Surely that could be inferred from the fact that the object is
spatially within the parent?


Sure it can, but I think there is something to be said for tagging 
things explicitly. I would only tag it in this way when it is part of 
the official address.



This usage is useful but probably a little difficult to consume,
particularly as there seem to be rather more usages of addr:place as a
synonym of addr:city.

The way I've always undersood addr:place was not as a synonym
for addr:city but rather to specify the bit of the address between
the road (addr:street) and the post town (addr:city).


My understanding has always been that addr:place is similar to 
addr:street, except when the unit in question isn't a street but some 
other grouping of addresses such as a business park, retail park or 
shopping centre, which serves a similar function to a street in the 
address.


For example:
Unit 5
XYZ Retail Park
Suburb
City

As far as I'm aware this has been what the wiki has said since the tag 
was first proposed and I remember mailing list discussions broadly 
agreeing. The wiki page - 
http://wiki.openstreetmap.org/wiki/Key:addr:place - does explicitly 
state it shouldn't be used instead of addr:suburb.

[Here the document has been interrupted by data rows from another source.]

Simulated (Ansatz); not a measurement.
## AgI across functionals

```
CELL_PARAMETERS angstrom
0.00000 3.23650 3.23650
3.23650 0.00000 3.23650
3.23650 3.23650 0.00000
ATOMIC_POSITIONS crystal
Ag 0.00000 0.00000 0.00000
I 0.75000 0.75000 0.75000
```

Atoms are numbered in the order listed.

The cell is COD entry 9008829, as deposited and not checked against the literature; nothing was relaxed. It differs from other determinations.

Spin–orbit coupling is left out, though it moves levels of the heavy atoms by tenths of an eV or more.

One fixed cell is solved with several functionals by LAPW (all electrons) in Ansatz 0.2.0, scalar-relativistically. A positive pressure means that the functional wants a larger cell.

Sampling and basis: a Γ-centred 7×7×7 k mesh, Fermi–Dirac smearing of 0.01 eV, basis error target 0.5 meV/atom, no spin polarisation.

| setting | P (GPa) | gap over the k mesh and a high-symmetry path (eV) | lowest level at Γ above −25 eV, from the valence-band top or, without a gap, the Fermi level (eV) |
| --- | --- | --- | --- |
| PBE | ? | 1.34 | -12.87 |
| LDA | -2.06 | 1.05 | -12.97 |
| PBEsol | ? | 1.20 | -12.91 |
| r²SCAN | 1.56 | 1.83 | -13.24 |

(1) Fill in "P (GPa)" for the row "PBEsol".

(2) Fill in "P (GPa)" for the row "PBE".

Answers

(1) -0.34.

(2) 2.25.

It's unfortunate when a tag is used by different people to mean 
substantially different things, because it makes the data less useful. I 
think there should be a wiki page dedicated to UK addresses, which would 
suggest best practices for tagging more complicated addresses. The only 
reason I haven't already created one is the lack of discussion and 
consensus over issues like parent/subsidiary streets, usage of 
addr:interpolation on buildings, and so on.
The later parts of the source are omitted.